Remember all those people, all these my people that came out of the woodwork and act like
they were listening to his music?
Oh my God, I'm so devastated.
Yeah, no you weren't.
You never brought this guy up ever
You just want to act like you were fucking
Digging deep into fucking hip, but you weren't you weren't okay
Sorry most of this is the drive
Okay, 20% of this is me actually just being a douche. Oh
By the way, the guy died in his hometown of douchey France.
D-O-U-C-H-Y.
Do you know some guy in the New York Times just recently had to let everybody know that,
you know, as much as you're enjoying La Piscine, it wasn't a good movie.
You know what I mean?
Fucking.
It's unreal. it's unreal it's unreal you know what the problem is like no chick wants to fuck a groupie and
then entertainers have to pay the price for it it's so just imagine the arrogance
of just sitting there hey you guys are all enjoying this,
you're actually wrong, it actually sucks.

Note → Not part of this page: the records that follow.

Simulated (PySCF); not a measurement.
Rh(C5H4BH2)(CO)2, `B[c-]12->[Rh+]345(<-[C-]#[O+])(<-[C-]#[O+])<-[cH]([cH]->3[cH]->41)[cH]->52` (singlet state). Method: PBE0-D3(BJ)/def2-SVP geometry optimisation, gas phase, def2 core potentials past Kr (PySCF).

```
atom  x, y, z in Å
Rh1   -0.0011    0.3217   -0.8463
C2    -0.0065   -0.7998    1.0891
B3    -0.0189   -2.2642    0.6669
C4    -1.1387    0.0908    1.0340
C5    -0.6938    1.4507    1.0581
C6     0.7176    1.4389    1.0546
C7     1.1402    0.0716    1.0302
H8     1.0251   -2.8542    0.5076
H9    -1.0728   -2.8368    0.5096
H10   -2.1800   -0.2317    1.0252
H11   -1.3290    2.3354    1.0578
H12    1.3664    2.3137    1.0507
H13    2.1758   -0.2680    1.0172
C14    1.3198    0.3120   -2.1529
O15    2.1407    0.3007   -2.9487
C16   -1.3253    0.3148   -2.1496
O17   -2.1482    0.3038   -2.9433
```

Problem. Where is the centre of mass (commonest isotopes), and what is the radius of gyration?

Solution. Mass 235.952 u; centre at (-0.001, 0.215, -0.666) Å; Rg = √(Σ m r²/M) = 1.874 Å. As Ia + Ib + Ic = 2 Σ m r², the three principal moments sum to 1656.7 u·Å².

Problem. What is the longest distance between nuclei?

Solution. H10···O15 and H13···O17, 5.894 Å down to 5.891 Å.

Here's a spoiler alert on L'Opocite, and I'm going to tell you why I fucking loved that
movie.
All right?
Here comes the spoiler.
Here comes the spoiler, here it comes.
All right.
When the dude kills the other dude in the pool, what I love about it is
I don't think he has any intentions of doing it. I
think at first
It's just strikes him as funny
That this guy who's living his dream because the guy outside the pool isn't living his dream
And this other guy was successful in entertainment
and the other guy flopped. And it kind of got back to him that he talked shit and said that he wasn't
talented or whatever. So the successful guy is now drunk and the guy whose book failed throws him in
the pool and it's late at night and there's nobody there. And the guy's trying to get out of the pool
and he just, you know, he starts to get out and the guy just pushes him
back in the pool
And he goes you fucking assholes all in French and then he starts to go to get out again
He does it again, and I just think with each time he does it
It the the to finally have power over this guy or maybe just control of his life
I don't think that he decides I'm going to fucking kill this guy.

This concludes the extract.